On 30 Dec 2013, at 06:28, Jason Resch wrote:

In the space of all possible movies, the ones that are watchable or meaningful to human viewers would all be highly compressible. The ones that are random snow, despite containing more information, would not make interesting movies. So maybe there is something to your idea that interesting is related to short descriptions. We did evolve to find entirely predictable and entirely unpredictable things boring, there may be some ideal blend of predictability and unpredicability that we find most engaging.

Yes, it is the redundancy of the information related to the notion of universal machine. It is contained in Post numbers, which is a sort of UD by itself (when seen in some way): 0, 00000011011110010110001111100101001001110 ... with nth digit = 0 or 1 according to the fact that the nth programs (with 0 input) stop or not. (It is an halting oracle, and of course is not computable, but it is compressible).

The non computable maximal compression of Post number gives Chaitin Omega number, which delete all redundancies in the UD, and thus the whole physics!

Anything interesting and beautiful is highly redundant, like the Mandelbrot set for example.
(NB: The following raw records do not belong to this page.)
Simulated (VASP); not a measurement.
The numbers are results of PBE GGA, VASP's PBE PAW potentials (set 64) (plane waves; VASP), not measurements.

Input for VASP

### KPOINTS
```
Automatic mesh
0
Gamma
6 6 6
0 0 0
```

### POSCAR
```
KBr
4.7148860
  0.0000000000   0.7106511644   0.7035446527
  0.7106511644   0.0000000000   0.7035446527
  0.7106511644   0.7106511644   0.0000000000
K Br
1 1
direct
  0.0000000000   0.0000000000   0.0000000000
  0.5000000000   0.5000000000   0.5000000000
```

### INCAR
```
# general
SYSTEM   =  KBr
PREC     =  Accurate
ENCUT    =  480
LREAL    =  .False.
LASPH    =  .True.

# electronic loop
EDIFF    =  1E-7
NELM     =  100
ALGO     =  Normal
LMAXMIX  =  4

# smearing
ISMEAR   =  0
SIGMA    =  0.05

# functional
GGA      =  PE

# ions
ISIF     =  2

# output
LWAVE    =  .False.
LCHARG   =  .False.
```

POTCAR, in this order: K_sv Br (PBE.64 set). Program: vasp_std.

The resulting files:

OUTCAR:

In recursion theory, it is the difference between two complementarities: the simple/immune complementarity discovered by Post (and rediscovered by Chaitin in term of algorithmic compression) on one par, and the creative/productive complementarity, also discovered by Post, where "creative" has been shown later to be equivalent with Turing universality (or sigma_1 completeness) by John Myhill, (using Kleene second recursion theorem).